No amount of obfuscation would cover the fact the demographic invasion from Bangladesh has resulted in the native people becoming a threatened minority in their own lands. A proud race which withstood Islamic invasions and chased the Mughals out of their lands stand subjugated today, defeated by its very own Mir Jafars and Jai Chands. Lower Assam is as good as lost to us now, with the ethnic cleansing in this round of riots resulting in exodus of the remaining Hindu population from those districts. It took less than 3 years to cleanse Kashmir valley, 20 years to cleanse the West Pakistani lands to erase its Hindu population, and 25 years to irretrievably Islamise the East Bengal Lands. It has taken barely a century to silently invade and cover large swathes of Assam and adjoining states. The fact that the initial Bangladeshis were refugee Hindus does little to soothe the angst of the overwhelmed people. Who, in his right mind would be so generous so as to take in so many dependents that he turns to being a dependent himself? Unfortunately, for the North Easterners, the Tripura tribal has lost the land of his forefathers to refugees from the other side. The same way, Barak valley had turned into an outpost of Bengal long before the problem of Muslim infiltration had raised its head.

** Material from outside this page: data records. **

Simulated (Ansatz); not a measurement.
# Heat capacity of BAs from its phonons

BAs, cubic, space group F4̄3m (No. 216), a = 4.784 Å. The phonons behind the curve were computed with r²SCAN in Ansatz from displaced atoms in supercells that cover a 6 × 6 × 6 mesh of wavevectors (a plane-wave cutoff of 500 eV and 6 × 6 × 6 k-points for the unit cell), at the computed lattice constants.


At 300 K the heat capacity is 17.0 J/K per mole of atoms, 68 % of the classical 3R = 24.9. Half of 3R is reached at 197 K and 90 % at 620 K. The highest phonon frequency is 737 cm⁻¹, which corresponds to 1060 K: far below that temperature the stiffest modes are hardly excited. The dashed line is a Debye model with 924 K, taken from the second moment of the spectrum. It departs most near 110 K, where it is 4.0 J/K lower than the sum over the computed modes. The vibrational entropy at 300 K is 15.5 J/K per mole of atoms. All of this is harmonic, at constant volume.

Some columnists have tried to give a spin to this entire saga by claiming the Bodo angst to the chauvinism of MNS. Are these people even aware of the import of what they are speaking about? To claim that the Bodo hostility to the Muslim infiltrator, if not controlled, will spill over to the Adivasi, to the Assamese and then the Indian is Goebbelsian propaganda of the worst order. Which Nation in this world would grant infiltrators rights? Forget about rights on an equal footing with its citizens? Even the celebrated Human Rights icon Au Sang Su Ki draws the line when it comes for ‘rights’ for the Rohingya Muslims, who by all accounts, are not Myanmarese citizens but descendants of Bangladeshi infiltrators. And since Myanmar won’t accept them and Bangladesh has little use for them, what better than to accommodate them in India? One can only wonder on how could over four thousand of them manage to supposedly cross Myanmarese borders and travel across Assam, Bengal, Bihar and Uttar Pradesh to reach New Delhi to demand rights on our lands?

Over millenniums, India has been a melting pot of people from various races coming, settling and then finally mingling with the Hindu society. These people adopted the Hindu way of life, their dress and the language such that we cannot even make out the origin of people in our midst. But, these were people who wanted to be one amongst us. How can the Indian Nation embrace people who come stealthily, displace and dispossess us and wish to become masters of our destiny?

Is it only a matter of time that another feckless Prime Minster will exclaim ‘My heart goes out for the people of Assam’ once again?

Wednesday, March 21, 2012

Not a Reformer certainly

I hold no brief for Mamata Banerjee but cannot help but wonder on what exactly has she done to deserve the hostility of the ELM? If it is on account of her rusticity, the media darling Lalu can give her tips anyday. If it is her propensity to throw tantrums, she can learn a thing or two from Jayalalitha. If it is her opportunism, she will be a student to the likes of Nitish, Naveen and Paswan and if it her populism, Manmohan Singh can teach her a thing or two.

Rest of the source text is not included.